With all the talk of future paywalls to view online articles from newspapers, bloggers are worried that many of the free links they provide to readers may be doomed to extinction.
Peter Kafka of All Things Digital, part of the Wall Street Journal Digital Network, writes:
Will the paywall the New York Times is building scare away the paper’s natural allies—bloggers who like to link to the site?
Wait a minute! Do bloggers function as “natural allies” of the mainstream media, or are we their harshest critics? Leaving that aside for the moment, bloggers will be heartened by this e-mail that NY Times spokeswoman Stacy Green sent to Kafka in response to his query:
Once the pay model is implemented next year, the majority of our readers will be unaffected when using the site and will continue to have the same experience they have always had. Readers will only be prompted to pay after reaching a certain reading limit.

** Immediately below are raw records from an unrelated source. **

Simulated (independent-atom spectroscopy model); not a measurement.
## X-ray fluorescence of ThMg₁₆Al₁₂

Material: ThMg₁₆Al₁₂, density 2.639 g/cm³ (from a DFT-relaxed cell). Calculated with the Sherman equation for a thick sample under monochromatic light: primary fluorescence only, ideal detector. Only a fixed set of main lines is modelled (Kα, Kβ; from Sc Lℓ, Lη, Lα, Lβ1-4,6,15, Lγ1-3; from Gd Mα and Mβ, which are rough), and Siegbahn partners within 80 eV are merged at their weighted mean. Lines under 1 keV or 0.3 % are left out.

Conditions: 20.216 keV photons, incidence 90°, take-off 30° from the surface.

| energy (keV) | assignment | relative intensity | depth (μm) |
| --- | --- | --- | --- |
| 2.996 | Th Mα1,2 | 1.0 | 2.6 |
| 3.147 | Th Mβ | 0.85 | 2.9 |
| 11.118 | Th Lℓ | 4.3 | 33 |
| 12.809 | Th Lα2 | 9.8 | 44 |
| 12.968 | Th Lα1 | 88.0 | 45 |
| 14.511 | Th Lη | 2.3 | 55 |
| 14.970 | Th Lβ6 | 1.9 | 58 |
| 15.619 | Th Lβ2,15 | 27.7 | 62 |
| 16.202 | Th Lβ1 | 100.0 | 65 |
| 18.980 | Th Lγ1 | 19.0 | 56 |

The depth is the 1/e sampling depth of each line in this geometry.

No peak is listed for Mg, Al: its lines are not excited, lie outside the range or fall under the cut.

The pay model will be designed so readers that are referred from third party sites such as blogs will be able to access that content without hitting their limit [emphasis added], enabling NYTimes.com to continue being a part of the open[?!?] web. We have not yet set the reading limit and we will communicate that once we have made the decision.
What’s not clear from this is whether the bloggers themselves will hit the paywall after accessing a (still unannounced) number of articles per month, with the intention of passing the links on to readers. CultureGrrl, as a subscriber to the dead-tree version of the Gray Lady, will, I believe, continue to have free online access. (Or maybe they’ll erect a special paywall just for me!)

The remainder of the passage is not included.